In an article in the Australian, Dennis Shanahan wrote:
THERE has been a radical change in the economic lexicon of the Gillard government, the economy is no longer a "two-speed economy" but a "patchwork economy". This alteration in political imagery and language marks a dramatic shift in Labor's approach to economic management and reform.
It is not a superficial or accidental change of language but reflects a fundamental change in emphasis in economic policy which has come from the turmoil of the past 18 months, which cost Kevin Rudd his job as prime minister.
I was interested in this comment because it bears upon something that I have been writing about for a number of years, something that is also relevant to my discussion on un and under employment.
By its very nature, the concept of the Australian economy is a statistical abstract, as are those of the various state economies. Just because there is a political boundary, just because we collect statistics based on those boundaries, does not of itself say anything about the validity - the meaning - of the resulting statistical constructs.

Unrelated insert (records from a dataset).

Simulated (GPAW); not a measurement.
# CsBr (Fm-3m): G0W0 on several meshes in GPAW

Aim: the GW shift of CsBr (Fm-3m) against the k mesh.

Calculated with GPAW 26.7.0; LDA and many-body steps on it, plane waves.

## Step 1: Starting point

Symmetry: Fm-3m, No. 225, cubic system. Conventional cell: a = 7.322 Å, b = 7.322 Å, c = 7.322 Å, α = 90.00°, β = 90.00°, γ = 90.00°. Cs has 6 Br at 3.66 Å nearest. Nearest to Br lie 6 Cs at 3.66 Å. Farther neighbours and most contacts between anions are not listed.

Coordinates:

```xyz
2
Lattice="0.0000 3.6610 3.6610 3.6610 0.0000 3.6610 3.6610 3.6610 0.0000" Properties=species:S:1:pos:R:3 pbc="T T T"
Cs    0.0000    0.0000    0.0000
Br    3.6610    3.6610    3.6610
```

In the case of Australia, I have long argued that the way statistics are used acts to conceal variety to the sometimes detriment of policy making. In the case of NSW, I have gone further and argued that the progressive fragmentation of the state means that the very concept of a NSW economy has lost meaning. It now exists only in a statistical sense.
I think that it is quite clear that Australia is indeed a patchwork economy. The problem to my mind lies in properly understanding the implications of a "patchwork economy". Assuming that the concept is sound, what does it actually mean for public and especially economic policy? To what degree does it mandate changes in approach?
I think that the answers to these questions are unclear. However, at the very least, it is a useful reminder of the need to take variation into account, of the way that general policies play out in quite differential ways in different parts of the country depending upon on-ground conditions.